Extr
Named Entity Recognition (NER) and Relation Extraction (RE) library using Regular Expressions
Install
pip install extr
Example
text = 'Ted is a Pitcher.'
Find Named Entities from text.
from extr import RegEx, RegExLabel
from extr.entities import EntityExtractor
entity_extractor = EntityExtractor([
RegExLabel('PERSON', [
RegEx([r'ted'], re.IGNORECASE)
]),
RegExLabel('POSITION', [
RegEx([r'pitcher'], re.IGNORECASE)
]),
])
entities = entity_extractor.get_entities(text)
or add a knowledge base
from extr import RegEx, RegExLabel
from extr.entities import create_entity_extractor
entity_extractor = create_entity_extractor(
[
RegExLabel('POSITION', [
RegEx([r'pitcher'], re.IGNORECASE)
]),
],
kb={
'PERSON': ['Ted']
}
)
entities = entity_extractor.get_entities(text)
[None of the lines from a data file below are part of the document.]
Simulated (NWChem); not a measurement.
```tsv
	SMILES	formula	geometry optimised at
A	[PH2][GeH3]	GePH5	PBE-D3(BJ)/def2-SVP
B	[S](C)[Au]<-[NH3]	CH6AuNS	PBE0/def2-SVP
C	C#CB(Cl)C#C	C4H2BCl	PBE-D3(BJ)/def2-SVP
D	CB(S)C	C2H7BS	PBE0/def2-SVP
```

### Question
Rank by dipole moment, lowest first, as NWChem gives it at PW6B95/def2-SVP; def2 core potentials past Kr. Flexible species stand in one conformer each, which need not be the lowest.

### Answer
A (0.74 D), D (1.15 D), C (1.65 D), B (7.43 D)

2. Visualize Entities in HTML
Annotate text to display in HTML.
from extr.entities.viewers import HtmlViewer
viewer = HtmlViewer()
viewer.append(text, entities)
html = viewer.create_view(custom_styles="""
.lb-PERSON {
background-color: orange;
}
.lb-POSITION {
background-color: yellow;
}
""")

Annotate and Extract Relationships between Entities
from extr.entities import EntityAnnotator
from extr.relations import RelationExtractor, \
RegExRelationLabelBuilder
relationship = RegExRelationLabelBuilder('is_a') \
.add_e1_to_e2(
'PERSON',
[
r'\s+is\s+a\s+',
],
'POSITION'
) \
.build()
relations_to_extract = [relationship]
annotated_text = EntityAnnotator().annotate(text, entities)
relations = RelationExtractor(relations_to_extract).extract(annotated_text, entities)